The basic premise on the line is that practicing something improves both a person’s aptitude on the task and general mental abilities. This was how teachers used to justify teaching Latin, on the principle that the dead language would improve memory and logic in children, New York Daily News reports.

But researchers found that this was untrue. While practice does develop skills in performing a task, it does nothing for broader mental acumen. In the 1970s, for example, a group of students practiced remembering random numbers. They excelled at it, recognizing over 70 digits in an instant. But when they were asked to remember letters, they could not name more than 10, the same as before they started training.

Then in 2008, a new experiment sought to contradict the 1970s findings. Scientists at the University of Michigan trained participants on working memory tasks. Working memory means a person’s ability to juggle information. The team found that people who practiced working memory tasks performed better at other working memory tasks.

The study suggested that perhaps researchers had jumped to conclusions in saying that brain training was impossible. Several studies followed, with many supporting brain training, while others contradicted the University of Michigan results. Soon, enterprising companies jumped on the opportunity to develop brain training games, promising big things.

Now, a new team reviewed 375 scientific studies and came to the conclusion that brain games, in fact, are not useful. Many of the studies they analyzed failed to account for the placebo effect, meaning some people who knew the brain games would make them smarter tried harder, not became more intelligent.

Daniel Simons, a co-author on the study and a psychology professor at the University of Illinois at Urbana-Champaign, says they were disappointed that the evidence was weak.

It would be really nice if you could play some games and have it radically change your cognitive abilities. But the studies don’t show that on objectively measured real-world outcomes.

Earlier this year, researchers tested the placebo effect in brain training. They posted fliers around a college campus, all of which were recruiting participants in a study. Some of the fliers had the title “Brain Training & Cognitive Enhancement,” while others did not mention the purpose. All participants played brain games for an hour, which was too short a time to show any benefits. But the people who thought they were in a brain enhancement study showed improvement at the end of the hour, while those who had no idea did not.

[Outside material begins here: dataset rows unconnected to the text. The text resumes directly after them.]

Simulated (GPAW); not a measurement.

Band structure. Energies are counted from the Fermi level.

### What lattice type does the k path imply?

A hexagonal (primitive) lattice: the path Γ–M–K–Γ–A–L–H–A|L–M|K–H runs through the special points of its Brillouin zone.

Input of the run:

According to this new study, this is the most significant flaw in brain game studies: failure to account for people’s expectations.

In the handful of studies that followed procedures and parameters, researchers consistently found that respondents improved at tasks with practice, and some even get better at similar tasks. But there has been no evidence of an across-the-board enhancement in intelligence from playing these games.

The study was published in Psychological Science in the Public Interest.